2017 Australian Open Day 11

2017 Australian Open Day 11 - Federer reaches the final at 35 years of age. (photo: ATP)

2017 Australian Open Day 11 – Federer reaches the final at 35 years of age. (photo: ATP)

We’re into the last four, and the narrative of this year’s Australian Open couldn’t have been written better… so far. 2017 Australian Open day 11 saw the Williams sisters turning back the years in the women’s draw, and we’re staring down the barrel of a similar throwback on the men’s side. Once the “Big Two” before Murray and Djokovic came along, Roger Federer and Rafael Nadal have defied many odds to find themselves in the semi-finals. The prospect of one more Fed/Rafa Grand Slam final has had many-a-mouth watering.

We’re not there yet, however. First, Federer would have to get by fellow Swiss, Stan Wawrinka.

The Swiss Champions

Perhaps more surprising than the fact that Federer finds himself in the semi-finals given his age and lengthy layoff, is the ease with which he has been able to get here. His opening two rounds were scrappy, sure, but as soon as the top players started lining up in front of him, Federer started knocking them down with remarkable efficiency. Dispatching Thomas Berdych in straight sets raised a few eyebrows. His battle with Nishikori may have been a tighter affair, but it never really felt like Nishikori’s game.

After Andy Murray’s unexpected fourth round exit, many considered Wawrinka the favourite to take the title. And even going into this match he was the (very slight) favourite.

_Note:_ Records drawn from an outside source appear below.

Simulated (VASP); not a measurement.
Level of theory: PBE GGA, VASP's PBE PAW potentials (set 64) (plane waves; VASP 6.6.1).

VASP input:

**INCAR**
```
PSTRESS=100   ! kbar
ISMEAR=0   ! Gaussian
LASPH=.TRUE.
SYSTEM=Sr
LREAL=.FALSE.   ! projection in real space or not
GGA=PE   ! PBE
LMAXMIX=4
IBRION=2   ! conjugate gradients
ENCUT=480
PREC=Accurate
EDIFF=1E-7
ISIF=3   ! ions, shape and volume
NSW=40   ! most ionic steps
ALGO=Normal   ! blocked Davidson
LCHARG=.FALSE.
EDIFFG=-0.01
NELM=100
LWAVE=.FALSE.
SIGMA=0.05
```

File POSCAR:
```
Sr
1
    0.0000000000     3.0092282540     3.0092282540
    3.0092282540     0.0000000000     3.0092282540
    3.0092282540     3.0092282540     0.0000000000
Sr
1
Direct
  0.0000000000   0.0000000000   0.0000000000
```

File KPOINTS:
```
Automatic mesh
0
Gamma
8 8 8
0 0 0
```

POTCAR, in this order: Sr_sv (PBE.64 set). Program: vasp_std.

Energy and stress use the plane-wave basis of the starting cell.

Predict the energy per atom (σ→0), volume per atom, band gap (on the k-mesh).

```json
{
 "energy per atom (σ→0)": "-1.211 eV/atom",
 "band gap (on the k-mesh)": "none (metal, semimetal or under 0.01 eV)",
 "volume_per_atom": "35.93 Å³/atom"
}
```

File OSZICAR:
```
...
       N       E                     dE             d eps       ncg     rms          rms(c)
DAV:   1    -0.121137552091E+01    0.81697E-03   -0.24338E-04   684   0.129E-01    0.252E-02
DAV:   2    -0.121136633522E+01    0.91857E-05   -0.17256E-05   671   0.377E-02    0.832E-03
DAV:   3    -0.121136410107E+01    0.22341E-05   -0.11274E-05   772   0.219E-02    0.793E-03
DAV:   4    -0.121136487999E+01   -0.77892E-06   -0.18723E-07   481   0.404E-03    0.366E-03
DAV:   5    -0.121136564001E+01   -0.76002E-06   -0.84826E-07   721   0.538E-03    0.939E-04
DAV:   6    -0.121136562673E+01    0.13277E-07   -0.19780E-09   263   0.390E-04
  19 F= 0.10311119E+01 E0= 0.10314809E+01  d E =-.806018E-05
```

Federer had other plans, however.

The Match

The first set was fairly comfortable for both players. Both holding serve easy enough, both taking a few points on each other’s serve. Until it wasn’t. With Wawrinka serving to stay in the set and take it to a tiebreaker, he found himself at 30—30. A succesful hawk-eye challenge by Federer brought up set point for the 17 time Grand Slam champion. The next point saw Federer employing a “one more ball” approach that would have made Andy Murray applaud, and he was rewarded when Wawrinka netted a forehand down the line.

The second set was not as competitive. Wawrinka was able to stay with Federer for a few games but the break came earlier this time. At 3—2 to Federer on serve, Wawrinka found himself 15—40 down. He managed to save one of the break points, but not the second as he netted a backhand. Federer remained solid for the rest of the set, closing it out with a comfortable service game to take the second set 6—3.

At this stage Wawrinka looked dejected and beaten, and many were expecting another impressive straight sets victory for the former world number one.

But it wasn’t over yet.

Stan’s Comeback

Federer’s level dropped in the third set. Remarkably so. And Wawrinka—a three time Grand Slam champion—did not fail to capitalise. In a set that took barely twenty minutes, Wawrinka powered through to take it 6—1. Federer never really looked in the set, and people tuning in during this set could have been forgiven for thinking that broadcasters had gotten the score wrong!

Wawrinka came out all guns blazing in the fourth set, immediately breaking Federer to make it six games on the bounce. The momentum shifted again in the second game as Federer returned the favour, breaking Stan’ run of games. The game continued on serve until the ninth game. After fighting off an assault on his own serve, Wawrinka got a second break to take the set 6—4 and bring up a deciding fifth set.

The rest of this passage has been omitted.